Whole home remodel – Keeping character while modernizing

This 1943 split-level home was in need of a major whole home remodel to work for a young couple who was in the midst of planning their wedding.

Home remodeling goals and challenges

  • We wanted to create a functional and beautiful home where this young couple could begin their lives together and have ample room to grow.
  • Since the couple wanted the home to be ready for them to move into by their wedding, we had a stringent deadline that we had to meet.
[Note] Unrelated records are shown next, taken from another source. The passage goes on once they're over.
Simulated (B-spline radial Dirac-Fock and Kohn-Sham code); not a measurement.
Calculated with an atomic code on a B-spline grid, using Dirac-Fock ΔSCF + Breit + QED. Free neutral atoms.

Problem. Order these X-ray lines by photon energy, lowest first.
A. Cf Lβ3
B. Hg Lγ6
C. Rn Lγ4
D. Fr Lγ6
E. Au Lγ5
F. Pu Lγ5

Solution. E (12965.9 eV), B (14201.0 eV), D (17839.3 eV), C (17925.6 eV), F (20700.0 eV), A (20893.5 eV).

  • We converted what had been a one-car garage into a functional living room. To do that, we had to level the existing floor and do some concrete work when we discovered an old oil tank line that still contained oil. What used to be a garage door became a graciously sized picture window. We replaced a glass block window with a 7’ dual casement window that let in more light. We then reworked the ductwork to give the space sufficient airflow.
  • An interesting aspect of this project was a challenging chimney. A chimney that was about 4.5’ wide was exposed on the roof, but in the basement, the interior start of the chimney was just 18” x 18”. That led us to wonder whether there was actually a chimney behind the plaster and lath walls. To find out, we dissected a wall on the second floor and discovered that the chimney was in fact there. We followed it from the basement to the attic and removed it, leaving the exposed part on the roof to preserve the home’s architectural character.
  • We then restructured the framework to allow us to open up the wall space that had concealed the chimney and housed the laundry room closet on the first floor. That extra 7.5’ wide space on the first floor allowed us to create a wide hallway to the new living room. A small, second-floor laundry space with a stackable washer and dryer was created in the new master bedroom closet. The second-floor space that contained the chimney was converted to a cubby with 5 storage shelves.
  • We converted one of the home’s original 4 bedrooms into a master bath. Running plumbing into the new space required creativity, since the joists were too small to allow for any cuts. Creating a dropped ceiling in the pantry below allowed us to run pipes above.
  • As is often the case when remodeling an older home, there were frequent surprises behind the walls and ceilings. Electrical termination boxes were hidden as a result of previous repairs that had been done by someone else without a building permit and not to code. We rewired those areas to bring the home up to current Mecklenburg County Building Code requirements.
  • On the staircase, we wanted to preserve the original handrail, both for aesthetic and code reasons. To do so, we custom cut new balusters to fit the rail.
  • To make the flooring come together seamlessly throughout the home, we installed interlocking boards over the existing upstairs hardwoods and downstairs tile.
  • We changed out all the baseboards; patched the plaster walls where needed; primed and painted the stained woodwork; and repainted the interior to make the space more open and inviting.
  • In the kitchen, we added a tile backsplash and changed countertops.
  • Throughout the home, we installed new ceiling fans and lighting fixtures for a more energy efficiency and an updated appearance.
  • We replaced the existing wood entry door with a new more efficient and safer front door and included a mail slot to add authentic charm.
  • A frosted glass barn door leading from the master into the new bathroom allows light to flow into the space while preserving privacy.
  • We wanted to retain some of the architectural character of the home. One small way in which we did so was by converting old glass knobs that were in the home into dummy knobs so we could use them on the master bedroom’s double entrance doors.
  • Despite a hurricane and a holiday, this entire project took just eight weeks to complete and was finished on time for the couple’s wedding.